Do you think passive solar power ever gets a little jealous?
In many ways passive solar energy is like the quiet sibling of solar electric power and solar thermal energy.
While all the attention is going to the rooftop photovoltaic panels and solar hot water heaters, passive solar is humbly doing its work in the background.
Thankfully things are changing, however, and the amazing benefits of passive solar energy are starting to get some much-deserved attention.
To learn more about what passive solar power is capable of and how it can heat your home without a furnace, we spoke with passive solar expert Stephan Tanner.
Stephan has more than 30 years of sustainable-design building experience including the design of Waldsee Biohaus, the first-ever certified PassivHaus building in North America.
Here’s what he had to say about passive solar power:
SolarPowerBeginner: The term passive house (Passivhaus in German) refers to the Passivhaus standard for energy efficiency in buildings. How did you first get involved with the design of these ultra-low energy buildings?
Stephan Tanner: I’ve been involved with leading-edge building projects, processes and technologies for more than 30 years, most recently as a principal of Intep (www.intep.com) – short for, “integrated planning” – our consulting firm founded in Switzerland in 1979. Our focus is on delivering high-performance, resource-efficient and sustainable buildings.
My first opportunity to apply this know-how in the U.S. arose from a request by the Dean of “Waldsee” – the German language village at Concordia Language Villages. He wanted to construct a leading-edge “environmental living center” to demonstrate modern, resource-efficient, German living.
Since the project’s major donor was the German Foundation for the Environment (www.dbu.de), the idea of “proving” this leadership vision by applying the German Passivhaus Standard (www.passivhaus.de) for this education building was a natural.
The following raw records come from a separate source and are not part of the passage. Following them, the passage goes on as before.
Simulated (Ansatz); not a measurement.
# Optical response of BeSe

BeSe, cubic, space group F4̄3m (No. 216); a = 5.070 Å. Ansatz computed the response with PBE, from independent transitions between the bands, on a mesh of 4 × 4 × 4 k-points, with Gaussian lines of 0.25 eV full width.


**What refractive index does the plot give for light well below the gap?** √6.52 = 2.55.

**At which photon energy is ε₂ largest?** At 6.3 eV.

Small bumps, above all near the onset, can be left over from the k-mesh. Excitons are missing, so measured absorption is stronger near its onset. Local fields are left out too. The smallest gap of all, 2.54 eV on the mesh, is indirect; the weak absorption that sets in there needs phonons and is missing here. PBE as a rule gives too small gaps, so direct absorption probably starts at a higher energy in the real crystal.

SolarPowerBeginner: The PassivHaus standard can generate an energy-use reduction of 85-90%. What are the elements of a Passive House that allow for this incredible reduction in energy use?
Stephan Tanner: The PassivHaus standard is based on making a traditional heating system obsolete.
This is accomplished by pushing the concept of super insulation (max. heating energy of 15kWh/yr) along with building air tightness (≤0.6 air exchanges at 50Pa) and passive heat gains (new window technology) to a particular heat load.
The result is an 85-90% reduction in heating energy.
SolarPowerBeginner: The windows of a Passive House are oriented towards the equator to maximize passive solar gain. How important is this orientation in achieving the Passivhaus standard?
Stephan Tanner: Good architectural design always considers orientation, building massing, internal zoning and window design. But those considerations do not make or break PassivHaus performance.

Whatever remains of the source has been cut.